Yes, and not at all coincidentally, some people here (e.g. me) have argued that one shouldn’t use Aumann’s theorem and related results as anything other than a philosophical argument for Bayesianism and that trying to use it in practical contexts rarely makes sense.
The same is also true about any number of obscure mathematical theorems which nevertheless don’t get posted here. That doesn’t help clarify what makes this result interesting.
Here are three theorems about Bayesian reasoning and utility theory:
Your prior expectation of your posterior expectation is equal to your prior expectation.
Your prior expectation of your posterior expected utility is not less than your prior expected utility.
Two people with common priors and common knowledge of their posteriors cannot disagree.
ETA: 4. P(A&B) ⇐ P(A).
In all these cases:
The mathematical content borders on trivial.
They are theorems—you cannot avoid the conclusions if you accept the premises.
Real people often violate the conclusions.
Real people will expect an experiment to update their beliefs in a certain direction, they will refuse to perform an observation on the grounds that they’d rather not know, and they persistently disagree on many things.
There are many responses one can make to this situation: disputing whether Bayesian utility-maximisation is the touchstone of rational behaviour, disputing whether imperfectly rational people can come anywhere near the ideal implied by these theorems, and so on. (For example.) But whatever your response, these theorems demand one.
For those attempting to build an AGI on the principle of Bayesian utility-maximisation, these theorems say that it must behave in certain ways. If it does not behave in accordance with their conclusions, then it has violated their hypotheses.
This, to me, is what makes these theorems interesting, and their simplicity and obviousness enhance that.

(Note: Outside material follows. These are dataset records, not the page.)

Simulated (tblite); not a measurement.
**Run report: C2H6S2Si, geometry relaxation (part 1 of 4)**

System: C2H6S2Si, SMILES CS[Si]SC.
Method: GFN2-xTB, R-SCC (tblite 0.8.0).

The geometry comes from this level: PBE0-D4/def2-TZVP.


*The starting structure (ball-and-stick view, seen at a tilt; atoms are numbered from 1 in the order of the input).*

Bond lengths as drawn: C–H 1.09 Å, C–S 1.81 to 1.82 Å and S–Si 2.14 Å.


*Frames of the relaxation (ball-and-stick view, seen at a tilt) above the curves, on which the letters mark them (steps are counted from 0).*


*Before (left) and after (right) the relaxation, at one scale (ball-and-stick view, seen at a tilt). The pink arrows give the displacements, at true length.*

Thanks, that clarifies things.
(I would personally not put this in the same category in interestingness as Aumann’s disagreement. It seems like the reasons why Aumann doesn’t apply in real life are far less obvious than the reasons for why this theorem doesn’t. But that’s just me—I get your reasoning now.)
Suppose I consider whether to blackmail you. I do not have the ability to prove that I have the means to do so. You thereby would elect not to give me what I want—you’re willing to take the risk. So I don’t blackmail you.
If I gained the ability to prove that I have the means to do so, you would gain nothing if I didn’t have the means, but lose if I did have them, because you would now be blackmailed and forced to give me stuff.
For instance, someone is providing you with information about where the princess is… but they secretly prefer that you be eaten rather than wed another!
It is explicit in the hypotheses that you know how reliable your observations are, i.e. you know P_c(u|o).
It is explicitly stated in the hypotheses that you know how reliable your observations are.
Where? I see
It’s always a good idea to read below the fold before commenting, an example of more information being a good thing.
(BTW, my deleted comment was a draft I had second thoughts about, then decided was right anyway and reposted here.)
P_c(u|o) is assumed to be known to the agent.
No need to be snide. I think the description of your theorem, as written above, is false. What conditions need to hold before it becomes true?
I think it is true. I don’t see whatever problem you see.
As you indicated, the information assumed in the proof is not assumed in your gloss.
Perhaps it should read something like, “the expected difference in the expected value of a choice upon learning information about the choice, when you are aware of the reliability of the information, is non-negative,” but pithier?
Because it seems that if I have a lottery ticket with a 1-in-1000000 chance of paying out $1000000, before I check whether I won, going to redeem it has an expected value of $1, but I expect that if I check whether I have won, this value will decrease.
“The prior expected value of new information is non-negative.”
But summaries leave out details. That is what makes them summaries.
Because of all the simplifying assumptions, the theorem proved in the post has no bearing on the question posed in the title.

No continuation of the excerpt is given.